Regarding is my second software as a service company. My first, Instant Housecall (remote support software like Teamviewer), is still running, but the market has changed a lot and it’s time to try my hand at something new.
Instant Housecall has been running for 17 years so far. It is still reliably churning out revenue albeit at a slower pace than it used to. If you had told me when I started that Instant Housecall would be around 17 years, I wouldn’t have believed you. I thought at the time that software had a lifespan of about five years. I remember saying, “If Instant Housecall makes just $30,000 I’ll be happy.” Millions of dollars later, I’m still not.
Regarding is a completely different animal. It’s a Slack app, and I’ve never built a Slack app before. My experience this time around is completely different.
When I started Instant Housecall, I worked full time at a large telco in Toronto. I would plop down on the floor, sitting between my coffee table and my couch, at the end of each day, and bang out code on a laptop that had to be twisted for the sound card to work. That’s what I did with my vacation days, too.

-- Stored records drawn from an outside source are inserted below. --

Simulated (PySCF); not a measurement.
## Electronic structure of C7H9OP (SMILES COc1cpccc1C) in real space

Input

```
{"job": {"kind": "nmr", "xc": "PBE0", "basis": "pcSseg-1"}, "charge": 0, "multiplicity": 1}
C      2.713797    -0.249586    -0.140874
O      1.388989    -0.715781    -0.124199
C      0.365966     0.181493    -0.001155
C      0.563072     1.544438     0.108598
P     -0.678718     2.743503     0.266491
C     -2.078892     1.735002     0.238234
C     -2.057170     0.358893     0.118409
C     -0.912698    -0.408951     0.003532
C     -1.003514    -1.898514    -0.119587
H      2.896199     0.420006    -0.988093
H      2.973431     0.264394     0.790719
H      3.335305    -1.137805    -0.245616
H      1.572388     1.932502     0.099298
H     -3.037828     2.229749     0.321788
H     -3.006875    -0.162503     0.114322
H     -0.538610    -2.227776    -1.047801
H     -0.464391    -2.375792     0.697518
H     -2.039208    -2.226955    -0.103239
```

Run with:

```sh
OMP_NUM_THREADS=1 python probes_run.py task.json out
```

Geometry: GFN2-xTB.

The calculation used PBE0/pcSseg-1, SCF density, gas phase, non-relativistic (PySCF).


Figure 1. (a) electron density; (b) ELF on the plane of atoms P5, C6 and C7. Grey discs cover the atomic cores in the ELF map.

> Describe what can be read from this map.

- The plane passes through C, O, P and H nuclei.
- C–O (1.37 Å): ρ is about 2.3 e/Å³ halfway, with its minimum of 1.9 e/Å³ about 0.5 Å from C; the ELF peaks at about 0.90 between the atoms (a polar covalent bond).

With Regarding, I’m not doing any of the coding. I’ve hired a fantastic developer, Maciej, whose work is simply better than anything I could create. It’s also all on AWS, a platform that I have some knowledge about, but not enough to code a full-fledged app the way he has.
Developing it yourself vs. hiring a developer
I didn’t have the money when I started Instant Housecall to hire developers. I had to do it all myself. But that necessity was clouded by my own judgement too. I thought nobody could do it better than I could and quite frankly didn’t trust anyone to not steal my idea (remote support software at the time was innovative and there were few competitors). If I were starting from scratch again, which I guess I pretty much am now, I would hire someone. Here’s why:
· It frees you up to think about other things. So much more goes into a software company than the code. In fact, the code itself is probably one of the smallest parts of any software company.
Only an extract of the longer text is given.